The Denton City Manager, George Campbell, released a memo to the City Council today outlining his recommendation on a possible 3rd party consultant to review the Renewable Denton Plan as forwarded by DME. The City Council is set to discuss these recommendations as part of our Work Session meeting scheduled for Tuesday afternoon.
As you will see from this memo, the city manager recommendation is limited in scope and in line with the majority of council who recommended a narrowly tailored review of the plan within a very short timeline.
Renewable Denton is one of the most ambitious renewable energy plans in the nation and has plans to scale our renewable portfolio from 40% to 70% by 2019, reduce emissions associated with our energy portfolio by 74%, divest us from a coal power plant, and lower our overall natural gas consumption by 37%.

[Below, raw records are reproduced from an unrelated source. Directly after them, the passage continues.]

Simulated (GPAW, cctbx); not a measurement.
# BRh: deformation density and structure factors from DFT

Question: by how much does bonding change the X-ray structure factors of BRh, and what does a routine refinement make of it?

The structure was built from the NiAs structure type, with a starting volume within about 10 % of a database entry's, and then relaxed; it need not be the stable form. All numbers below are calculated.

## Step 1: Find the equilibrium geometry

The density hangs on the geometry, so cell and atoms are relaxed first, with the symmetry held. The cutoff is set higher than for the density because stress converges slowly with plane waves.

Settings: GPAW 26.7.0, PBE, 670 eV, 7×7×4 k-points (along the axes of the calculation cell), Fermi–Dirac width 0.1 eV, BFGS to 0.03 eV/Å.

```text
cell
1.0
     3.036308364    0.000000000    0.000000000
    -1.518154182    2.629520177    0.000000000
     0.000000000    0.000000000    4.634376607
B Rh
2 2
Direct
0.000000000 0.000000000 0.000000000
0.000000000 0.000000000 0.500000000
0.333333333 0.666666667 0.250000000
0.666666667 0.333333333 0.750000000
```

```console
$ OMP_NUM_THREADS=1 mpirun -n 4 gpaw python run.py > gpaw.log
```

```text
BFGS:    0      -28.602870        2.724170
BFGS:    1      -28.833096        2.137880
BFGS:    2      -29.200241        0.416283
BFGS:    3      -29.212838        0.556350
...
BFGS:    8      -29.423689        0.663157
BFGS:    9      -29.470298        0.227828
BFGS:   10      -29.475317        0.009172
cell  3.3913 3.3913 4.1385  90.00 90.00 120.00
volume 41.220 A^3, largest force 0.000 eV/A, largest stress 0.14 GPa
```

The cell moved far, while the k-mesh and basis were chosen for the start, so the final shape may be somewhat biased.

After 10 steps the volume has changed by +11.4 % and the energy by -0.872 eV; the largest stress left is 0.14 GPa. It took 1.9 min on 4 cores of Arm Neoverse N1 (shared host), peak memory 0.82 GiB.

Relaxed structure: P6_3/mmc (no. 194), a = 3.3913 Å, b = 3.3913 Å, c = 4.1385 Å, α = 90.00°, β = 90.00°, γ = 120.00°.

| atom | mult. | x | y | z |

I look forward to hearing the results of this review and fully anticipate the consultant will recommend the Renewable Denton Plan as forwarded by DME.
NextGen Climate, the nation’s leading advocacy group calling on cities around the country to get serious about tackling climate change, is working overtime to convince our nation’s city leaders to commit to pursuing 50% renewables by 2030. That’s 15 years from now. Denton is going all the way to 70% by the end of 2019.
I look forward to moving this historic plan to a vote and acting quickly to implement the Renewable Denton Plan in Denton.
The Denton City Council will meet at 2pm on Tuesday to have a Work Session followed by a 6:30pm Regular Session. Go here to find the entire agenda with links to back-up material.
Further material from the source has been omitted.